Inspiration
On June 1st, 2025, when I was informed of the hackathon and decided to join, I was looking to work on an imminent real-world problem that's affecting myself, my community, and probably the whole world—one that could be resolved by tech and showcased in this hackathon. That's why, the next day when I was heading to downtown Toronto for an event, I was inspired by the problem and the solution that came to me right after it. That morning, the beautiful skyline of the city was shrouded in a sad gaze of haze and smoke that had reached the city from burning wildfires up in the north, increasing polluted air alerts across many Canadian cities, including my own. The feeling of helplessness in the face of such a massive environmental challenge was the direct inspiration for this project: to empower ordinary citizens with technology to become the first line of defense against wildfires.
What it does
The Citizen-Assisted Wildfire Detection & Prevention System is an end-to-end platform designed to create a dense, low-cost, and resilient early-warning network for forests. It works through four key layers:
- Low-Cost Sensor Nodes: Battery-powered devices equipped with smoke and flame sensors are deployed by citizen volunteers. Each sensor is assigned a unique geographic coordinate as its ID, eliminating the need for expensive and power-hungry GPS modules.
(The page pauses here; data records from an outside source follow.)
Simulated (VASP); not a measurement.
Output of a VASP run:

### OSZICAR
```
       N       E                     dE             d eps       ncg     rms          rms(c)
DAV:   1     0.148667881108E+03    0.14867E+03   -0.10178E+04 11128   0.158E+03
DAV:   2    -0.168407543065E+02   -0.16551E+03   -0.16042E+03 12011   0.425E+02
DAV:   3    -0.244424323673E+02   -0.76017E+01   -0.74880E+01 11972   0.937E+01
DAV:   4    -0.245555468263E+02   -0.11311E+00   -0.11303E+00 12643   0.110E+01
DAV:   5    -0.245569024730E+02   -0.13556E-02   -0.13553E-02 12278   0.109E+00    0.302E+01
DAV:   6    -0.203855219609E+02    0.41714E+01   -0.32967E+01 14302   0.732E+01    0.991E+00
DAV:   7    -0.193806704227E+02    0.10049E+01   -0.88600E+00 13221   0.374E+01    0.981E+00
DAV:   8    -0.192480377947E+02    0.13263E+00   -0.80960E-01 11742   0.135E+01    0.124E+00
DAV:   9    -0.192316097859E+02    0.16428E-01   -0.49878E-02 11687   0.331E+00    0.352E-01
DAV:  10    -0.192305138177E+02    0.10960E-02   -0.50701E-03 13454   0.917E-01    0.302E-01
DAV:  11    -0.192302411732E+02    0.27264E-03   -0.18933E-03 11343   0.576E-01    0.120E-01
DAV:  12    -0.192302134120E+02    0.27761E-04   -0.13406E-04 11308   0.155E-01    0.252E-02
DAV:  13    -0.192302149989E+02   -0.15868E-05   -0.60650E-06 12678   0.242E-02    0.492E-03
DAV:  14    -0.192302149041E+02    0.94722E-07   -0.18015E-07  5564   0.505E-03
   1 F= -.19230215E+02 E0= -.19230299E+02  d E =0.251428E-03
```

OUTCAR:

- Dual-Protocol Communication: The sensors feature a resilient communication system. They first attempt to report status and alerts via the long-range Sigfox network. If Sigfox coverage is unavailable, they automatically failover to a decentralized LoRa Meshtastic network, relaying messages through other nearby sensors until they reach a gateway.
- Intelligent Edge Gateway & AI Hub: A powerful hub, built on an NVIDIA Jetson AGX Orin, acts as the bridge between the off-grid LoRa mesh and the cloud. It not only relays data but also serves as a Federated Learning Hub, training predictive AI models on local sensor data without ever compromising the raw data itself.
- Central Management Portal: A comprehensive web portal serves as the command center.
- Citizens can register, select deployment coordinates on a map, and use a groundbreaking WebUSB tool to provision their sensors directly from their browser—no technical skill required.
- Fire Crews have an admin dashboard to view a real-time map of all sensors, receive instant alerts, attest to fire events, and manage the network.
- Blockchain Rewards: The system integrates with the Algorand blockchain to automatically reward citizens for validated, successful fire alerts, creating a powerful incentive for community participation.
How we built it
We designed a full-stack solution, combining embedded systems, edge AI, cloud infrastructure, and a modern web front-end.
Sensor Node Hardware: We chose the STMicroelectronics NUCLEO-WL55JC1 for its powerful and efficient dual-mode Sub-GHz radio. We coupled this with an MQ-2 Smoke Sensor, an IR Flame Sensor, and a standard 18650 Li-Ion battery for power.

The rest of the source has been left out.